I did not see anybody shoot from that window, but what I did see because my camera was trained on them from the moment they jumped up, was on those policemen who opened fire indiscriminately from the boxes in which they were hiding.

They could not possibly have seen people throwing the stones because they were in the boxes. From the moment that they jumped up, they opened fire. I did not see any of those that were shot, stoning that vehicle. It is very funny that people who are in boxes could see out of this boxes and fire on the people that were so-called stoning. I never saw those children stone.

The one child that I had photographed was just outside on the path, on the garden path and there was a policeman,

I don't know whether khaki or blue uniform, because my pictures that I had taken was in black and white, he seemed really shocked after what he had done.

I take it that he had fired on that child. I am not sure, but he seemed in a very shocked state.

I am not trying to speak up for any of the police, but he did seem bewildered. If you look at photographs outside there, you will see that he looked very worried. There was chaos there and I don't think I will ever forget it.

I will never, ever forget it because I mean, I have seen death, I have seen a lot of death. At night I can't sleep, I lay awake and I think about all these killings.

Those in those boxes started shooting on the left hand side and on the right hand side. There was a young Afrikaner, or White in a railway coat, and he was one of the main shooters because he had a double barrel shotgun, a pump gun, not a double barrel he had a pump gun and he had this long jacket on.

The person that sat in front, is the policeman, young policeman who was in a camouflage uniform and he rounded up the young boys and girls who we thought were responsible for the stoning.

It seemed to me that they went there to arrest children and they did go there, this was premeditated murder because they planned it, they did plan it. They knew where the stoning was going on, they were supposed to keep peace and order, they did not, they went there to kill.
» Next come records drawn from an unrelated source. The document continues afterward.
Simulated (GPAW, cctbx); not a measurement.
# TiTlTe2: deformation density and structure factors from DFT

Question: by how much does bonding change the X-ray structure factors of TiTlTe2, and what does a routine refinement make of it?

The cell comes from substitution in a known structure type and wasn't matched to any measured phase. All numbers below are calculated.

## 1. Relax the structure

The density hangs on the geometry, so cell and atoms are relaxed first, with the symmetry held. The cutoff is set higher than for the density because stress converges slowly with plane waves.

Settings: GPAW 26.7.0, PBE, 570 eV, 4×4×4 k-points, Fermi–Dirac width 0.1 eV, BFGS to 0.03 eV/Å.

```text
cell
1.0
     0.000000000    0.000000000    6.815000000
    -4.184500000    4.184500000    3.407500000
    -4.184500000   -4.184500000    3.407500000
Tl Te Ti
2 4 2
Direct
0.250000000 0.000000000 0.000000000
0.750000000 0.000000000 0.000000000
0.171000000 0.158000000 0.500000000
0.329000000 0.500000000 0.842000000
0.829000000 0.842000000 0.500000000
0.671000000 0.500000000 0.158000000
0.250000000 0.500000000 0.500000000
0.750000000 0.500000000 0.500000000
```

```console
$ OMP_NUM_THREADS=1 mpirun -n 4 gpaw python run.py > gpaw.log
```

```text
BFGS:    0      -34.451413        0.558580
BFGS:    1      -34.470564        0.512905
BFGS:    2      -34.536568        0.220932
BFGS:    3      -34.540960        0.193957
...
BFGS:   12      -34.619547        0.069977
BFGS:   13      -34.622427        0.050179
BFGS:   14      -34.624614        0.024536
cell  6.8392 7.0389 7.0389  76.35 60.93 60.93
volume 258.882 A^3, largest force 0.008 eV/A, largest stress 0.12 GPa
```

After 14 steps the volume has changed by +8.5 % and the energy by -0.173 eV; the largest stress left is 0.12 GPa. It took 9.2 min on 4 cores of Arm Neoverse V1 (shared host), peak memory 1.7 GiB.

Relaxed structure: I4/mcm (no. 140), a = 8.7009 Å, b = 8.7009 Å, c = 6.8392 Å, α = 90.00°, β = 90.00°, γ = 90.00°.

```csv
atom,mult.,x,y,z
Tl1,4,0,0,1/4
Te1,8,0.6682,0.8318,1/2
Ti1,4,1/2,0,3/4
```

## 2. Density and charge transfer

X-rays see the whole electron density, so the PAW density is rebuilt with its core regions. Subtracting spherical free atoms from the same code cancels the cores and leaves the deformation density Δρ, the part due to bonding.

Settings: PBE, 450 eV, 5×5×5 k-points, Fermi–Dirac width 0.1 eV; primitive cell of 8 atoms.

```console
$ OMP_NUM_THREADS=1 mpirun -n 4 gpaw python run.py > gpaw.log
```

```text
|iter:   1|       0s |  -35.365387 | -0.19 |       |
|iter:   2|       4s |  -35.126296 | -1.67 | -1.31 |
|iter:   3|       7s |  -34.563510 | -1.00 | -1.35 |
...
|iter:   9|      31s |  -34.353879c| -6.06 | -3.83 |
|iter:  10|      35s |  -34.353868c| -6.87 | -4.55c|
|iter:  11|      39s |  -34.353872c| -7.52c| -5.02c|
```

It seemed to me the South African Police employed people, even today, who enjoy you know this rioting that went on, for them it was a daily thing where they could get a lot of, it was enjoyment, it was excitement for them.

They would go out and afterwards, I am sure some of the questions you asked the last speaker here, was what do you think of afterwards, he said, well we go for a beer or something like that, they probably did the same, and also probably went to tell and brag about the amount and the people they had killed.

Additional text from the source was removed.